During the month of Ramazán he was most assiduous in offering up his devotions; and on the Leilet ul kadr,[23] he made such a distribution of money and of other benefits as had never been exemplified in any of his predecessors. After the termination of the fast, the usual salutations were attended to, and he again began to enjoy the pleasures which his palace afforded.

It having been alleged that the use of wine had been the cause of the disturbances and tumults which had taken place in the city from time to time, the pious and religious emperor, in order to put a stop to this forbidden and pernicious practice throughout the empire, ordered the laws to be enforced. The taverns were a perfect nuisance; and therefore the keepers of them had their licenses taken from them: the sellers of wine were obliged to flee, and their houses or shops were thrown down, without paying any regard whatever to the vast advantage which accrued to the government from this traffic; because of the great evil which it had done to the morals of the inhabitants. It was not long, however, before the use of wine again became as general as ever.

A messenger from Holland arrives in Constantinople.

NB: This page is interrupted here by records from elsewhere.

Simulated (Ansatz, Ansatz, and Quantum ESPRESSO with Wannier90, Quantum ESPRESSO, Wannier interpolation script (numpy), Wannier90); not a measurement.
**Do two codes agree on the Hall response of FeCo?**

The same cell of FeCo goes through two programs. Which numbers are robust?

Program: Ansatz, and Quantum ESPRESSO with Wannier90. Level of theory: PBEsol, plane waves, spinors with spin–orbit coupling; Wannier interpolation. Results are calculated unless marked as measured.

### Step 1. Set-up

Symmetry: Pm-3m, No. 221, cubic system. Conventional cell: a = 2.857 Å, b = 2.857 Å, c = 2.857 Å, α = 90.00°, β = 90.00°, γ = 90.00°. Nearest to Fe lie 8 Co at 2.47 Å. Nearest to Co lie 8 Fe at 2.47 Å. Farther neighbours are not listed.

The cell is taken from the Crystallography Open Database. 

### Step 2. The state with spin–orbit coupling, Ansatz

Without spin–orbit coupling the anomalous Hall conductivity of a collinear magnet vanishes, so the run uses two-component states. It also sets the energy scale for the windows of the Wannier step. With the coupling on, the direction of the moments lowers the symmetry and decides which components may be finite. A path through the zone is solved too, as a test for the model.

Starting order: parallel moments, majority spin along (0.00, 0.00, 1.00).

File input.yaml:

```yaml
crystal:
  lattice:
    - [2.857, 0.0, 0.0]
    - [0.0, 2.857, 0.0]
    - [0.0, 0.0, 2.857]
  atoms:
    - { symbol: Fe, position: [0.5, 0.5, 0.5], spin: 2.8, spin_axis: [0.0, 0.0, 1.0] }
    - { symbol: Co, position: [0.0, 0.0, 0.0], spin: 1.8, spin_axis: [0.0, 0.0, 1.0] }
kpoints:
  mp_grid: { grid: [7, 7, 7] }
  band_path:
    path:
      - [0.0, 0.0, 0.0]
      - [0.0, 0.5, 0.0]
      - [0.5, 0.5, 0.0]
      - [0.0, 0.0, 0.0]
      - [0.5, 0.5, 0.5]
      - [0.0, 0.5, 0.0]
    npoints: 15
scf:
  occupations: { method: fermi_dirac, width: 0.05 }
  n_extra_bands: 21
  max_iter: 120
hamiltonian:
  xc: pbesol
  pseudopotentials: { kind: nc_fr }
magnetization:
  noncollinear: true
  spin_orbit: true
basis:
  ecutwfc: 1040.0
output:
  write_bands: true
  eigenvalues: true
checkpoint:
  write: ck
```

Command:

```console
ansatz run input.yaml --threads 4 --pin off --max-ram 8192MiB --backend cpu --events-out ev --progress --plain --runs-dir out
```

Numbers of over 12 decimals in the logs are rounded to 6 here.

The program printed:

Messengers, with valuable gifts and rich presents for the Ottoman emperor, from the válí of Holland, a country bordering on the ocean on the north of France, with some large merchant-vessels carrying a variety of merchandize from the same country, arrived this year at the port of Constantinople. When the owners or skippers of these vessels asked leave to depart, they were allowed to do so, and so also were the messengers or ambassadors who had been honoured with lodgings in the imperial gardens of Scutari.

Kitanjí Omar Páshá was commissioned by the Ottoman government to proceed to Walachia and Moldavia, with the view of fixing and settling the authority of the Voivodas who had been appointed by government in these provinces, for since the days of the apostate Michael these countries had been in a most unsettled state. The chief of Transylvania, during the troubles which reigned in these two provinces, found means to attach some few fortresses to the jurisdiction of Temisvar; but when he learned that Sultán Ahmed Khán was in Adrianople, he became terrified, and instantly relinquished Lipova and Yanova, which of course were taken possession of by some of the border chieftains.

Afterwards, when a Polish army entered the territories of Moldavia, the governor of Silistria, Delí Hasan Páshá, marched against it and routed it.

A mosque is built in the garden of Stavros.

No mosque having hitherto been built in the garden of Stavros, orders were issued this year to erect one, besides some other necessary erections. The household troops and the attendants of the grand vezír finished the whole in the space of forty days. The emperor sometimes resided in this garden, and not unfrequently amused himself by sailing in his pleasure-boat in the straits of Constantinople.

Sultán Ahmed Khán resolves on a second journey to Adrianople.

Sultán Ahmed Khán, of restless disposition, like his great ancestor, Sultán Selím Khán, resolved on again visiting the city of Adrianople. Accordingly the grand vezír, Nesúh Páshá, the nobles, the emperor’s favourites, and ághás of the stirrup, were ordered, on the 9th of Shevál, to repair a second time to Adrianople. In conformity to custom, the vezírs and ulemá accompanied his majesty as far as Dávud Páshá, where they all took leave of him and returned to the city. At Burghas the emperor took up his lodgings in the mansion of Mohammed Páshá, the martyr, and attended the chase. On his first going forth to this sport, and whilst endeavouring to raise the wild beasts, a huge boar, resembling the devil, presented himself, and in his fury and rage terrified every one away: the emperor alone had courage to seize a spear, and, like a flash of burning light, attacked the ferocious animal. The grand vezír hurried forward to aid his master, and on finding, brave and powerful as the sultán really was, and though he had succeeded in stupifying the wild beast, that he had not yet killed it, immediately thrust his spear into the body of the wild boar, when the dogs instantly fell upon it. It amused the emperor exceedingly to see the manner in which the dogs applied their teeth to the carcass of the wild beast. In three days after this event the emperor reached Adrianople, where he spent the winter, alternately following the chase and attending to religious solemnities.